I don’t really care about the Black Panther movie. Character name sounds a bit racist to me, honestly. “Oh, he’s black, so he’s the Black panther.”
Everything I’ve seen from it so far, though, has been people telling me not to see it because as a white person, I do t deserve the entertainment. So I’m not going to see it.
Dear racist libtard douchebags,
1. You have none.
2. Couldn’t care less.
3. Bring it, you fascist jackasses.
4. Freedom of speech, beotch. Don’t need or asked for your permission, you thought-nazi. And good luck trying to stop the signal.
I never attend blockbuster movies the first couple of weeks. Remember James Holmes?
I might watch it when on Netflix. Maybe.
Aren’t we being told that we’re “racists” if we DON’T see it.
I’m confused.
Racist if you do, racist if you don’t. I hope they realize that if every white person stayed away from this movie, it would be a huge financial bust and the studio would never want to make another one.
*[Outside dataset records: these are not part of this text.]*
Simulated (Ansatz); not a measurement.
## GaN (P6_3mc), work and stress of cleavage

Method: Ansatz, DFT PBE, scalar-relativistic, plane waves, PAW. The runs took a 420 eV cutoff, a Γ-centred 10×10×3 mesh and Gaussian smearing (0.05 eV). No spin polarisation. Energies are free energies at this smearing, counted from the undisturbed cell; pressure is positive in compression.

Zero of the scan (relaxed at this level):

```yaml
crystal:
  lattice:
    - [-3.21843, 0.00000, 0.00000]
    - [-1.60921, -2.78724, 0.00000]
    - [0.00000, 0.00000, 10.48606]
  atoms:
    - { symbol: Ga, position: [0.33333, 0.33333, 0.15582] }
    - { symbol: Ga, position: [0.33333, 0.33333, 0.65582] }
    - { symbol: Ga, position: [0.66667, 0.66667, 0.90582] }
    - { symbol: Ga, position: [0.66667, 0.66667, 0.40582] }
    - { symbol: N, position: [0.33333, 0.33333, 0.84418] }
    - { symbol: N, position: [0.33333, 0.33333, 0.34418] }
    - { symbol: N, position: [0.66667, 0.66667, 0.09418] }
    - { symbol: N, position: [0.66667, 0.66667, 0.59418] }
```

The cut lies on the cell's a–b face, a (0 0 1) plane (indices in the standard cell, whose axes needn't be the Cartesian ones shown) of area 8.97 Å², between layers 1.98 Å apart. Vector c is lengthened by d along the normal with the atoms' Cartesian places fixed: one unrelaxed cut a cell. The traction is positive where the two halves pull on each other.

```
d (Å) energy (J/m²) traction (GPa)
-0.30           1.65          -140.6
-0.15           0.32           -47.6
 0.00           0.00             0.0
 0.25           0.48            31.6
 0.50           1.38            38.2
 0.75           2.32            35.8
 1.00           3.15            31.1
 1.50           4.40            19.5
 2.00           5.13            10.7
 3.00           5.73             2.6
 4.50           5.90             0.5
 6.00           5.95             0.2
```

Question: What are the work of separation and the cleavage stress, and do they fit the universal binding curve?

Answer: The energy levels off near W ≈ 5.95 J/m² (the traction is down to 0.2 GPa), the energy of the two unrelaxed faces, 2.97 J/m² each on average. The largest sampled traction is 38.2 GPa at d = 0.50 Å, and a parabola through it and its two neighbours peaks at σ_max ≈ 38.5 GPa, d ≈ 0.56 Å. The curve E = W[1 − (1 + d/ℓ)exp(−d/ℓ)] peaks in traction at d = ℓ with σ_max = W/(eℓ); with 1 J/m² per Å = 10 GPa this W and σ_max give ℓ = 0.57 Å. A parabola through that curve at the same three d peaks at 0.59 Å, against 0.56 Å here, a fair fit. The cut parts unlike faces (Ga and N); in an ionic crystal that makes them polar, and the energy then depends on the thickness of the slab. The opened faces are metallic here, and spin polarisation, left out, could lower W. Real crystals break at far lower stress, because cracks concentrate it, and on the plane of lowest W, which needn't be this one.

The expensive movie will fail without a white audience joining a black audience in buying tickets. There is no African- American ism of any sort. As mentioned earlier, there is a fictitious African country that is isolationist and willing to let the rest of shithole Africa go down the crapper. I enjoy super hero movies, I have waited for this one. I hope I am entertained by it. Unlike the rest of the continent, Wakanda might be a good place to live. Alas it is a work of fiction.